Dramatic shifts in the world of work through the digital economy bring a promise of creating more opportunities and better working conditions. However, social inequalities are often baked into these technologies. In countries, where the informal economy is a dominant source of income, especially for women, digital platforms can be both: a powerful driver of empowerment for enhancing freedom and human rights, and a source of new risks and exclusion, including emerging inequalities, forms of exploitation, threats to personal rights and safety.
Kenya, the “Silicon Savannah”
In a pioneering effort, Kenya has established what many observers deem essential digital infrastructure for the country’s development and achievement of the SDGs. The government has adopted an ambitious digitalization strategy, thereby greatly advancing its own connectivity, and becoming a model for the region and beyond. At the same time, the processes and mechanisms of digitalization in Kenya are currently being shaped by underlying intersectional disparities, including gender and post-colonial inequities, which are giving rise to a growing digital divide.
Risk of increasing economic exclusion
Whether in Kenya or elsewhere, experts agree that closing the gender gap in digital proficiency is crucial. If substantial population segments are left behind, “the empowered citizenry” in which everyone can thrive in the digital economy – promises set out in Kenya’s digitalization strategy – will not be met. What is more, the broader risk is not simply about lack of access to or use of digital services, but rather about economic exclusion more generally.

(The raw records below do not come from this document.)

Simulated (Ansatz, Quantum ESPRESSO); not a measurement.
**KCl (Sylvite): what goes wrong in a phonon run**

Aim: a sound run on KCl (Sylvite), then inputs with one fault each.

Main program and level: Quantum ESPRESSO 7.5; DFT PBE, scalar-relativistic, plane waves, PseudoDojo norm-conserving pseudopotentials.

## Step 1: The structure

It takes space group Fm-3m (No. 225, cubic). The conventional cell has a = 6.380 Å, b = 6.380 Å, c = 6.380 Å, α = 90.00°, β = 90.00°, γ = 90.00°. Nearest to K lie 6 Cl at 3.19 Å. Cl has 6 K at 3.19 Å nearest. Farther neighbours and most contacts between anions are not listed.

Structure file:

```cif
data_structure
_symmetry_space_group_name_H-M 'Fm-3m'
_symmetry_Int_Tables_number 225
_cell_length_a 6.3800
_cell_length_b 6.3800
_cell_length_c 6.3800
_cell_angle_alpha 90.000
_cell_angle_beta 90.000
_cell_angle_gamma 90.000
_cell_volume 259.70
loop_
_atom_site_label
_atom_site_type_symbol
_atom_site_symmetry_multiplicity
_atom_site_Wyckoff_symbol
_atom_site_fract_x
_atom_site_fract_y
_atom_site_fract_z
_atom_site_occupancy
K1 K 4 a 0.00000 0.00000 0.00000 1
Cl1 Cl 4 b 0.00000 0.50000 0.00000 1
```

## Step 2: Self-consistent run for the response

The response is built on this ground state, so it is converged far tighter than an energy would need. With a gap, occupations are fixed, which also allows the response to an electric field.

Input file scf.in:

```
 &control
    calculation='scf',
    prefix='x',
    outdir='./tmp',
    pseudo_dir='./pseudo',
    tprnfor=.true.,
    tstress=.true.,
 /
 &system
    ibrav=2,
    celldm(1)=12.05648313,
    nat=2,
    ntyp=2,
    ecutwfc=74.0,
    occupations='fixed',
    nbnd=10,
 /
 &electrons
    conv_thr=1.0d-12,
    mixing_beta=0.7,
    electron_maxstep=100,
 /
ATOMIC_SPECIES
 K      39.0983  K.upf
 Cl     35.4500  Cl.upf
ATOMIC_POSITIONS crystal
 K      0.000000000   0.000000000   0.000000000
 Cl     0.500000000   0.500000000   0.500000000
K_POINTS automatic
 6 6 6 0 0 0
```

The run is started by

The research project and its goals
Against this background, the project UPDATE proposes a grounded and nuanced research and transformation approach to explore how enhanced connectivity and technology could be reimagined in a feminist way.
The project will scrutinize two areas in which digitalization has been seen as holding major promise for sustainable development: a) safe and dignified employment and b) women’s mobilization and political participation.
The research focuses on three particular “use cases”:
- Use of digital technologies by formal and informal women workers to access employment and related opportunities (e.g., training);
- Use of digital spaces by formal and informal women workers and female activists to mobilize, organize, and network amongst themselves and with other movements;
- Use of digital spaces by formal and informal women workers to influence decision-making and development of policies and practices that affect them.
UPDATE aims at improving women’s digital resilience, and to empower digital workers to influence relevant structures and decision-making processes. In a transdisciplinary approach, the Kenyan-Swiss research team will identify challenges, highlight successful examples, and outline gaps. These steps will serve to improve the design of digital spaces, applications, tools and processes to better respond to gender-specific needs in digital employment.
Strengthening digital resilience, self-determination and rights
Generated through a transdisciplinary framework, this type of knowledge will help strengthen the digital resilience of communities and employees in Kenya, maximizing the potential to promote women’s empowerment, workers’ rights, social protection, and political engagement in the context of the gig economy.
The research also contributes to debates about gendered aspects of technology, and the way in which the digital revolution shapes working relations, thereby perpetuating or transforming norms of class and gender.
Research sites and partners
The primary research location is Kibera, an informal settlement in Nairobi. Kibera is home to an estimated 1.5 million people living in extreme poverty. Despite this, digitalization has flourished here, with large-scale mobile phone use and the prevalence of mobile money exchange. The project seeks to include other peri-urban and rural case studies in Kenya in areas of high digitalization.
UPDATE is rooted in collaboration between Swiss and Kenyan research institutions, and Kenyan feminist tech-activists.